2025 · 03 · 0411 min readdata engineering

Why I'd rather build the same Redshift query twice.

A defence of boring, idempotent ELT — why running the same SQL again on Monday morning should produce the same numbers, and what that actually costs to enforce in a real warehouse.

Every data team I've worked on eventually has the same argument. It starts on a Slack thread at 09:47 on a Tuesday, sounds like "the dashboard moved overnight again," and ends with someone — usually the most senior person — saying, almost as a confession: "yeah, just re-run the DAG and see."

That sentence has always bothered me. Not because re-running is bad, but because the only reason it's the answer is that we secretly don't trust our own pipelines to be repeatable. We don't trust that running the same SQL over the same source data will produce the same output. So we hit retry and hope the universe is in a better mood the second time.

This post is a long argument with that little voice. It is about idempotency as a first-class design goal in ELT — specifically in Amazon Redshift, because that's the warehouse I work in most days at Getir — and about the unglamorous patterns that make "just run it again" a feature rather than a prayer.

What "idempotent" actually means here

The word gets thrown around a lot, so let me pin it down. A pipeline step is idempotent when running it N times over the same input window produces the same output state as running it once. That is it. No more, no less.

It does not mean "fast". It does not mean "incremental". It does not mean "exactly once" in the distributed-systems sense — those are different properties and people conflate them constantly. A full TRUNCATE-and-rebuild can be perfectly idempotent and also incredibly slow. A clever incremental merge can be lightning fast and silently non-idempotent, drifting by a few rows each run until your finance team notices in a quarterly report.

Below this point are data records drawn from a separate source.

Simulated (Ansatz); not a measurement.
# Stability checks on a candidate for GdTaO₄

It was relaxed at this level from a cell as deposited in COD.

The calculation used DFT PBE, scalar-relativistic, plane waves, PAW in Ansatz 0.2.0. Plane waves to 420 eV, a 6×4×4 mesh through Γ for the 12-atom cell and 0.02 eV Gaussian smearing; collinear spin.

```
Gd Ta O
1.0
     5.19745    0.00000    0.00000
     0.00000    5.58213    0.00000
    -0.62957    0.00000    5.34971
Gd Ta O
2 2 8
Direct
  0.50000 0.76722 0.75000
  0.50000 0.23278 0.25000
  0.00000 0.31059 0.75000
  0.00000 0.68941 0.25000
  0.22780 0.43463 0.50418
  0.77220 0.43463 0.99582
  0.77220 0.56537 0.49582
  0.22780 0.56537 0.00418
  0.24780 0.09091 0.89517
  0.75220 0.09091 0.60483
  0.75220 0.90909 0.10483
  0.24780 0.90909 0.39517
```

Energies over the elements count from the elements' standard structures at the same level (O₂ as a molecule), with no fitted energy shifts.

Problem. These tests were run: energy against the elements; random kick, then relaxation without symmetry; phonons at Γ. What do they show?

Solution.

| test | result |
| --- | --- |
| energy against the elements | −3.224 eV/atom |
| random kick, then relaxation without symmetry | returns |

The test I use: if I take a downstream table, drop it, then re-run the last 30 days of pipeline runs in their original order, do I get bit-for-bit the same table back? If not, the pipeline is not idempotent — it is just usually correct.

Why this matters more in Redshift than in your laptop

Redshift, like most analytical warehouses, gives you very few transactional guarantees across multiple statements in a long-running ELT job. You can wrap things in BEGIN ... COMMIT, but you are still composing dozens of separate SELECTs, INSERTs, and DELETEs against tables that are simultaneously being written to by ingestion jobs and read by hundreds of dashboards.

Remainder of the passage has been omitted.